I don’t use InDesign all that often and when I do it’s for pretty straightforward layout projects. Now I’ve got a problem that totally confounds me and I’m wondering if you can pull me through. Perhaps I’m asking InDesign to do something it can’t do?
I’m trying to marry two images: a photograph of a window (exterior view) and a menu I’m designing, using InDesign. The menu is supposed to fit into the window frame in the photo. The finished image is just going to serve as a presentation for the restaurateur, that’s all, so picture quality is not of essence. None the less I’m going for a photorealistic effect. I want the finished sketch to look nice, not jarring.
I took the photo from a slight angle so the window (one pane of glass) appears trapezoidal in shape. But the trapezoid is none too ‘clean’ or regular because of slight lens distortion.
What I did was I ‘placed’ the photograph, in its full size, in an InDesign document to use as reference. The menu I designed is comprised of text and number of photos. I was planning on grouping all the elements in the menu, essentially creating one object that I’d be able to distort (using some type of ‘free transform’ tool) so that it would fit the window frame in my reference photo. To get a match of perspectives.

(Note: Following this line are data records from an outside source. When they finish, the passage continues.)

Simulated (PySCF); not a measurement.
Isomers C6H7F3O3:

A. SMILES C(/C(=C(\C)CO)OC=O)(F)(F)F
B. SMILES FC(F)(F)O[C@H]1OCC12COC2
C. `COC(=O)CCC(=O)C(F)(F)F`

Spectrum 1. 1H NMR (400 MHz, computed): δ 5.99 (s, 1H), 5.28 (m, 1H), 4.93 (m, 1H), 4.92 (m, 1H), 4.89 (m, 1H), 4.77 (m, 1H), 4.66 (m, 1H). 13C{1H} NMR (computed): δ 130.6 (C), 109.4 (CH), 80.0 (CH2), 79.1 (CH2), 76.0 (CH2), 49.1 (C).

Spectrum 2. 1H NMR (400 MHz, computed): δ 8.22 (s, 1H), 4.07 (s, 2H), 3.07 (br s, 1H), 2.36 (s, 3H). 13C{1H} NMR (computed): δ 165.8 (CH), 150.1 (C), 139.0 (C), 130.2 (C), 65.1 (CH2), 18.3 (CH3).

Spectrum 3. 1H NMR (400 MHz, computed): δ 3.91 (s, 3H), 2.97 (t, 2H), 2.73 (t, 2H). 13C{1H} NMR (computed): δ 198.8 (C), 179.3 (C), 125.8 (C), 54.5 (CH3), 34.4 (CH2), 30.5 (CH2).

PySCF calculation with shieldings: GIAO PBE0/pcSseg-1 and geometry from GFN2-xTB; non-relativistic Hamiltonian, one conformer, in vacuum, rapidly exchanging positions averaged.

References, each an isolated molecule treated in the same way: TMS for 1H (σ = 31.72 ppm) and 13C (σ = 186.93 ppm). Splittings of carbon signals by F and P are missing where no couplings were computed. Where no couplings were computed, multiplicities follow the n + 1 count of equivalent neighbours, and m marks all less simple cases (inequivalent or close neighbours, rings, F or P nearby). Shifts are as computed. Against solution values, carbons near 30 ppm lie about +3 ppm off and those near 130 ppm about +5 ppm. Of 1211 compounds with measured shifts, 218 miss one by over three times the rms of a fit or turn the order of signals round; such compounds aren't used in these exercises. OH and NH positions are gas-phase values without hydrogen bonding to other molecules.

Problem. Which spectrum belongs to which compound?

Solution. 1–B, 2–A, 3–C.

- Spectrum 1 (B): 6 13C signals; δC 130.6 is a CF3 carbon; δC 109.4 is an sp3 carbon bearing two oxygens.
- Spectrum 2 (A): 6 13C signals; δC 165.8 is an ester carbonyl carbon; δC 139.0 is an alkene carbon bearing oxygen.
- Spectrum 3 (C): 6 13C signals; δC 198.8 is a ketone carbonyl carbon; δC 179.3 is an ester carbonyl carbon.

Once I’d matched the perspective of the menu in InDesign to that of the window frame in the photo I thought I could simply import the distorted menu into Photoshop to finish the job.
I thought this process would be dead simple but it isn’t.
Basically I need a tool in InDesign that allows me to distort/transform an object any which way. I haven’t been able to locate that tool. Or is this something I should be doing in Illustrator?